Two papers from our goup got accepted to ICCV 2023!
Aram Davtyan*, Sepehr Sameni* and Paolo Favaro, in IEEE International Conference on Computer Vision (ICCV 2023)
We introduce a novel generative model for video prediction based on latent flow matching, an efficient alternative to diffusion-based models. In contrast to prior work, we keep the high costs of modeling the past during training and inference at bay by conditioning only on a small random set of past frames at each integration step of the image generation process. Moreover, to enable the generation of high-resolution videos and to speed up the training, we work in the latent space of a pretrained VQGAN. Finally, we propose to approximate the initial condition of the flow ODE with the previous noisy frame. This allows to reduce the number of integration steps and hence, speed up the sampling at inference time. We call our model Random frame conditioned flow Integration for VidEo pRedition, or, in short, RIVER. We show that RIVER achieves superior or on par performance compared to prior work on common video prediction benchmarks, while requiring an order of magnitude fewer computational resources.
Project website: https://araachie.github.io/river.
Sepehr Sameni, Simon Jenni and Paolo Favaro, in IEEE International Conference on Computer Vision (ICCV 2023)

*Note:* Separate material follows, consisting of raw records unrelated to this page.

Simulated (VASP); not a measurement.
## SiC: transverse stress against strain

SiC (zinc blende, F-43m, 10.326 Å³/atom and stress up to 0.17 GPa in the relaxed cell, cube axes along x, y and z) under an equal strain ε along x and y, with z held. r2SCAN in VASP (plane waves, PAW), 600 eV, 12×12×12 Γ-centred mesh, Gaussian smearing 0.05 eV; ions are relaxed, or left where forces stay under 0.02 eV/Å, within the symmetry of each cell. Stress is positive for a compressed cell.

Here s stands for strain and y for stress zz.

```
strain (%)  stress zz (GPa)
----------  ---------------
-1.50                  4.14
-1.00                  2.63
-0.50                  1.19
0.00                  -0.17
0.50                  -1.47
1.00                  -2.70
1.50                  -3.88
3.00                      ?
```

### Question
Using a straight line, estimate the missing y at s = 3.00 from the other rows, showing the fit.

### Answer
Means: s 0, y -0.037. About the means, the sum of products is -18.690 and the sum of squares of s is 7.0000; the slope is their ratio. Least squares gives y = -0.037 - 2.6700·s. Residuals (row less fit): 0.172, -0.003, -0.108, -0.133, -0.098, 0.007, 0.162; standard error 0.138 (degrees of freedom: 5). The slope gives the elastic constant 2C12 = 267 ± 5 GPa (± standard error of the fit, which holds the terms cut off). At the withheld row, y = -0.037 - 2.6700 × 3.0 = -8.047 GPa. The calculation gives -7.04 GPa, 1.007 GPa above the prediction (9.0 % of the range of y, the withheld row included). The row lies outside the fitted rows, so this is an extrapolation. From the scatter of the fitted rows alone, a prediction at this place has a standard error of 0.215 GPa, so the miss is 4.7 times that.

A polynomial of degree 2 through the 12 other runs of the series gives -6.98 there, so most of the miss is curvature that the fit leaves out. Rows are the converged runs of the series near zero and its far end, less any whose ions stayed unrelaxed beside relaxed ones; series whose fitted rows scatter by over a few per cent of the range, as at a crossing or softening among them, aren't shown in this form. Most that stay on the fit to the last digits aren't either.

We propose Spatio-temporal Crop Aggregation for video representation LEarning (SCALE), a novel method that enjoys high scalability at both training and inference time. Our model builds long-range video features by learning from sets of video clip-level features extracted with a pretrained backbone. To train the model, we propose a self-supervised objective consisting of masked clip feature predictions. We apply sparsity to both the input, by extracting a random set of video clips, and to the loss function, by only reconstructing the sparse inputs. Moreover, we use dimensionality reduction by working in the latent space of a pre-trained backbone applied to single video clips. These techniques make our method not only extremely efficient to train but also highly effective in transfer learning. We demonstrate that our video representation yields state-of-the-art performance with linear, nonlinear, and k-NN probing on common action classification and video understanding datasets.